GratefulB,
First we build a small pit by raking out a 2 to 3 inch deep pit by 30 inches or more, depending on the size of the rack. We then build a fire with any kind of smoking wood. We use red or white Bay wood as it is a local available smoking wood. We use old commercial refrigerator or freezer racks - one that when placed on bricks or half blocks will cover the coals. I have seen heavy duty expanded metal used. Then we soak in water three burlap bags - more if needed.

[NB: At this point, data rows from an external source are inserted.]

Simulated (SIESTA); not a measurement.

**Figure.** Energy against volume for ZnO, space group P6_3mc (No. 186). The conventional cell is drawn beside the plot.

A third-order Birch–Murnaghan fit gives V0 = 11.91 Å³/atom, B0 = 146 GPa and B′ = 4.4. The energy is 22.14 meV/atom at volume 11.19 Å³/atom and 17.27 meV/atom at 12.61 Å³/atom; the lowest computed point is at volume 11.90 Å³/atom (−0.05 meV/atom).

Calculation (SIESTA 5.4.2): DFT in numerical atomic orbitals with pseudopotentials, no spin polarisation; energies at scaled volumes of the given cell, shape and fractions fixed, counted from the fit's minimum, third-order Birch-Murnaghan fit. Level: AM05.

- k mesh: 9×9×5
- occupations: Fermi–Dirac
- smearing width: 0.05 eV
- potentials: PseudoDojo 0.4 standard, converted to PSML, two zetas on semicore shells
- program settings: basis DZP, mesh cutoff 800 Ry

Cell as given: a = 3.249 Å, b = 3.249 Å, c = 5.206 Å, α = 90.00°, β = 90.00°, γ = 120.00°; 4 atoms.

Take one or two bushels of oysters that have been washed with fresh water and pile them up on the rack directly over the coals (note: not fire, but coals) then cover the oyster pile with the burlap bags. We are now at the beer drinking stage waiting for the oysters to start opening up. The oysters are done and smoked when they first open. Too long on the fire will shrink the oyster and make it tough. It requires an operator that will turn the oysters over as needed using a shovel. Kitchen tongs are used to remove the now top layer of opened oysters to the plates - placing the burlap back as needed. The steam and smoke will give the oysters all the flavor they need, but we do serve lemon wedges and horseradish cocktail sauce. We just use paper plates, metal forks and plenty of paper towels to hold the hot oyster shells.
One of our sons in another state bought a bag of oysters and performed the same process with a new $300.00 gas BBQ. A few months later he had to replace the insides. Salt water and gas BBQs don't mix. However! He stated the oysters tasted just a good as the Cedar Key method.
I have smoked oysters in the Cookshack 55, both opened and un-opened. They did not turn out as well as the Cedar Key method - smoking a smaller amount and too much trouble. Clams in the 1 to 1 ½ inch size are grown here commercially and clams are sometimes mixed in with the oysters.